The name of the consumable attribute is set to pam-crash. You can use pc as a shortcut in the qalter -l, qselect -l, qsh -l, qstat -l, or qsub -l commands instead.
The attribute type is defined to be an integer counter.
The Requestable flag is set to FORCED. This setting specifies that users must request how many pam-crash licenses that their job will occupy when the job is submitted.
The Consumable flag specifies that the attribute is a consumable resource.
The setting Default is irrelevant since Requestable is set to FORCED, which means that a request value must be received for this attribute with any job.
Consumables receive their value from the global, host, or queue configurations through the complex_values lists. See the host_conf(5) and queue_conf(5) man pages, as well as Configuring Queues and Configuring Hosts.

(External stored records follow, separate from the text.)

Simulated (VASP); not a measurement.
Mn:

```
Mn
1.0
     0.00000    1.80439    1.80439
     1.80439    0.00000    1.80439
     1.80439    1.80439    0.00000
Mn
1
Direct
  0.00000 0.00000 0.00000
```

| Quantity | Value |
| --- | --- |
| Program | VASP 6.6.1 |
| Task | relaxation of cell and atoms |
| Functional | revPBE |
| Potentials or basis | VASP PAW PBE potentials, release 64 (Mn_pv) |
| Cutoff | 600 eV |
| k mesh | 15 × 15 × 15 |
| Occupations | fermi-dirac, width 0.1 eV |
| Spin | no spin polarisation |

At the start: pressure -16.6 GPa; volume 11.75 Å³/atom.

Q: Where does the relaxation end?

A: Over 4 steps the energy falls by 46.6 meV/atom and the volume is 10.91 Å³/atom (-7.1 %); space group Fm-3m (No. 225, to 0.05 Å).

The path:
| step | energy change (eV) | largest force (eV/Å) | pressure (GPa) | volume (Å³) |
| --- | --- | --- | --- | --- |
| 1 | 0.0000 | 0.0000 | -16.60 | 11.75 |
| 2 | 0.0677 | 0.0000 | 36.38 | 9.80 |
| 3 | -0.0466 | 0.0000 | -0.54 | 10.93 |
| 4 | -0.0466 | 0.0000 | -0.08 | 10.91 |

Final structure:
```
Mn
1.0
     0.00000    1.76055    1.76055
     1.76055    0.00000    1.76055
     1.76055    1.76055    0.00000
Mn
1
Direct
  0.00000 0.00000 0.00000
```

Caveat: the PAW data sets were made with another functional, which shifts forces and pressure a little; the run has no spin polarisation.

To activate resource planning for this attribute and for the cluster, the number of available pam-crash licenses must be defined in the global host configuration.
The value for the attribute pam-crash is set to 10, corresponding to 10 floating licenses.
Assume that a user submits the following job:
% qsub -l pc=1 pam-crash.sh
The job starts only if fewer than 10 pam-crash licenses are currently occupied. The job can run anywhere in the cluster, however, and the job occupies one pam-crash license throughout its run time.
One of your hosts in the cluster might not be able to be included in the floating license. For example, you might not have pam-crash binaries for that host. In such a case, you can exclude the host from the pam-crash license management. You can exclude the host by setting to zero the capacity that is related to that host for the consumable attribute pam-crash. Use the Execution Host tab of the Host Configuration dialog box.
The pam-crash attribute is implicitly available to the execution host because the global attributes of the complex are inherited by all execution hosts. By setting the capacity to zero, you could also restrict the number of licenses that a host can manage to a nonzero value such as two. In this case, a maximum of two pam-crash jobs could coexist on that host.
Similarly, you might want to prevent a certain queue from running pam-crash jobs. For example, the queue might be an express queue with memory and CPU-time limits not suitable for pam-crash. In this case, set the corresponding capacity to zero in the queue configuration, as shown in the following figure.
Administrators must often tune a system to avoid performance degradation caused by memory oversubscription, and consequently swapping of a machine. The grid engine software can support you in this task through the Consumable Resources facility.
The standard load parameter virtual_free reports the available free virtual memory, that is, the combination of available swap space and the available physical memory. To avoid swapping, the use of swap space must be minimized. In an ideal case, all the memory required by all processes running on a host should fit into physical memory.
The grid engine software can guarantee the availability of required memory for all jobs started through the grid engine system, given the following assumptions and configurations:
virtual_free is configured as a consumable resource, and its capacity on each host is set to the available physical memory, or lower.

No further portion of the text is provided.